Gerard Bertrand launches ‘ultimate’ Languedoc grand cru rosé

Charismatic Languedoc winemaker Gérard Bertrand has released a new pale pink rosé inspired by a temple, that he says epitomises the “ultimate experience of rosé’.

Clos du Temple, which has launched internationally, comes from Cabrières, an exceptional terroir that King Louis XIV described as the best place for rosé in the whole of France. Located in the heart of the Languedoc in the south of France, the terroir draws its singularity from its geology, a place where schiste and limestone meet above a subterranean water complex deep in the hills, which provides exceptional conditions for vines and water of great purity.

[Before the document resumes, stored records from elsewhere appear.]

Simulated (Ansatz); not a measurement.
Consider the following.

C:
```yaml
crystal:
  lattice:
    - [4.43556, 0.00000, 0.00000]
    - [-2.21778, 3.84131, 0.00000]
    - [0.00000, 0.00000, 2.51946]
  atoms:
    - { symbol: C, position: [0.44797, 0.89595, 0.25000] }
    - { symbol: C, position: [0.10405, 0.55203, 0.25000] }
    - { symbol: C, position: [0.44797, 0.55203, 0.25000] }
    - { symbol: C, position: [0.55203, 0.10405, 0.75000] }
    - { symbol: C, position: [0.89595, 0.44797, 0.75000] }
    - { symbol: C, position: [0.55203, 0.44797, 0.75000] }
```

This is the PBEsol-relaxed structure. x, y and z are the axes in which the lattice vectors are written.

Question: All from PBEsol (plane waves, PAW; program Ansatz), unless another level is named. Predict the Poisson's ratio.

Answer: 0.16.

According to Bertrand, the alchemy between the high altitude limestone and schistes will create a rosé “with great ageing potential”.

“Our ambition with Clos du Temple is to create a grand cru rosé in the Languedoc, to reveal the diversity and complexity of the terroirs from our region and to show the exceptional potential of the Languedoc,” he says.

“This is a rosé that stands apart from all others, a rosé of celebration that will be the first to be introduced in the universe of grands vins.”

Two years ago, Bertrand acquired two plots in Cabrières, Domaine du Temple and Château des Deux Rocs. For Clos du Temple he singled out a clos that clings to the hillside 240 metres above sea level, cloistered by the terrain and wild vegetation.

The eight-hectare plot is subdivided into seven parcels, which are farmed biodynamically, with each parcel’s grapes picked by hand at sunrise, and the small bunches pressed at low temperatures to preserve the freshness, flavour and aromas, and prevent too much colouration of the juice, before being vinified separately.

Before fermentation, the must is racked and clarified via gravity for 24 hours, without the addition of sulphur. The wines are subsequently aged in new French oak barrels for six to eight months, with bâtonnage (stirring of the lees).

Perfectly balanced

The wine is a blend of four red varieties and one white that has been designed to mirror a temple, with each variety playing a role, Bertrand explains. The Grenache Noir acts as the foundations, with old vine Cinsault and Syrah adding columns and walls, along with a “sublime” touch of Mourvèdre, and Viognier offering “a wonderful aromatic complexity and typicity to the wine” as the dome.

The result is a “perfectly balanced wine, with great length and extraordinary aromatic freshness”, he says.

The temple theme has also inspired the elegant bottle design, with its square base and pyramidical punt rising to a circular shoulder that symbolise the cosmos and the principles of biodynamics. Meanwhile, the terroir is evoked by an elegant band of gold showing the undulating hills that surround Clos du Temple.

Since the middle of the 14th century, the rosés of Cabrières have been served at official banquets, and it is appropriate that Clos du Temple was launched last month at modern day temples of gastronomy in Paris, New York and Los Angeles, paired with special menus created by iconic chefs Guy Savoy, Daniel Boulud and Jean George Vongerichten.

The gastronomic potential of the wine will be further explored as the brand partners with top chefs around the world over the coming months, the company said.